UPDATED 13:00 EDT / OCTOBER 22 2014

EMC CEO Joe Tucci NEWS

EMC welcomes a faster, more agile VCE back into its federation

EMC CEO Joe Tucci

EMC CEO Joe Tucci

EMC Corp. has put an end to days of speculation by confirming its intentions to buy out Cisco Systems Inc’s share of the Virtual Computing Environment Company (VCE). Once the deal is completed, VCE will be absorbed into EMC’s greater federation of companies.

In a press call this morning, EMC said it’s going to buy out most of Cisco’s shares in VCE before the end of this quarter, though the networking giant will retain a 10 percent stake.

“VCE’s size, scale and market reach now requires a more traditional business structure,” said Joe Tucci, chairman and CEO of EMC, in a statement. “Our commitment to increased investment will enable VCE to significantly expand the scale and scope of its solutions, helping customers take better advantage of hybrid cloud and next-generation IT opportunities.”

Once the dust has settled, EMC’s expanded federation will consist of five companies: EMC, VMware, Pivotal, RSA and VCE.

That is exactly the opposite of what one of EMC Corp’s biggest shareholders, Elliott Management, wants to see. The so-called ‘activist’ investment firm has been agitating in the background for weeks, trying to get EMC to sell off VMware to “maximize shareholder value”, even if it’s to the long-term detriment of both companies. Today’s announcement is a not-too-subtle statement of intent: EMC intends to keep its federation together at all costs.

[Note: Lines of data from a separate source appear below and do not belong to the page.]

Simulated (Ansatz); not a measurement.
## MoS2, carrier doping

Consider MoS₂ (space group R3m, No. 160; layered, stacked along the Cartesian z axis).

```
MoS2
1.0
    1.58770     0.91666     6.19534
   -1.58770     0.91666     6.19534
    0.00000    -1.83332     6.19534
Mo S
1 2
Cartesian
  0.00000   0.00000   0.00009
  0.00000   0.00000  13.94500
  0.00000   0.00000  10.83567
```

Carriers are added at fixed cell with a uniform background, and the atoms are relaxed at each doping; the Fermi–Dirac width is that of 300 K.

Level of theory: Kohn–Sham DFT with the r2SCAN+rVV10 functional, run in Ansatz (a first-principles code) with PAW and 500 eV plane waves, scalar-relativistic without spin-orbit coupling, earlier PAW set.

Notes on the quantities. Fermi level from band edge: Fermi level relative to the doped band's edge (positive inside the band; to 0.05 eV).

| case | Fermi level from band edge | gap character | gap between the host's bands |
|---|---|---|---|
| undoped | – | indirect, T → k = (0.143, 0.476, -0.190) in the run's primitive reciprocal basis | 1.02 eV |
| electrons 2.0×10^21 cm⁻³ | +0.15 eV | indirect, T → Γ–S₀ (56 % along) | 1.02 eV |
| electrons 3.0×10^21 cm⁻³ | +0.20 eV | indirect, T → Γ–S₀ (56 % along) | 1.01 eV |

Whether or not that will dissuade Elliot Management remains to be seen. “The last thing on investors’ minds is the future of VCE,” said Daniel Ives, an analyst with FBR Capital Markets, to Bloomberg. “EMC has a fire in its house right now and the company appears focused on painting its bedroom, while the Street wants a resolution on the strategic ownership situation sooner rather than later.”

What’s next for VCE

 

VCE sells converged vBlock systems based on Cisco’s networking and servers, EMC’s storage and VMware’s virtualization software. Up until now the company was jointly funded by its two parents – the EMC federation and Cisco – and it’s done well to date. According to Gartner, it’s the industry leader in converged systems, with quarterly revenues surpassing $500 million and 50 percent year-on-year quarterly growth. Equally important is that VCE has driven additional sales of both Cisco’s and EMC’s gear.

So why the sudden shake up? Actually, not all that much has changed. VCE will still do exactly the same thing, but with its own organization structure and mission. It will continue selling its vBlocks. It’ll continue to follow its strategy of “unleash simplicity”.

What is different is that VCE should be more agile without Cisco’s involvement. Cisco’s COO Gary Moore summed it up when he said that VCE is at the top of its market, and to stay on top it needs to move fast as the industry evolves towards hybrid clouds.

Within EMC’s federation, VCE’s reporting chain becomes a lot more streamlined. CEO Praveen Akkiraju will report directly to EMC II CEO David Goulden, which means he can make decisions faster, without waiting for the go-ahead from multiple owners.

“Now that VCE is a $2 billion company looking to expand beyond platforms to deliver hybrid cloud solutions, it’s critical to evolve to a structure that supports our broader mission from the technology and financial perspectives,” said Akkiraju.

Cisco still gets access to an important sales channel, and it was clear that vBlock will continue to be a joint Cisco, EMC and VMware effort. VCE will push forward with a number of new products already planned, including an ACI-enabled vBlock.

“As EMC, Cisco and VCE all look to build solutions and deliver solutions for a software-led and cloud-enabled world, there will be plenty of opportunities to work together,” wrote Wikibon analyst Stu Miniman in a professional alert. “VCE, EMC and Cisco all face threats from open source and hyperconverged (aka Server SAN) offerings; this restructure of ownership should enable – not limit – options of embracing/attacking new opportunities.”

We can only speculate about what the new VCE will achieve, but if its second incarnation is as successful as its first, backers and customers alike will see plenty of rewards.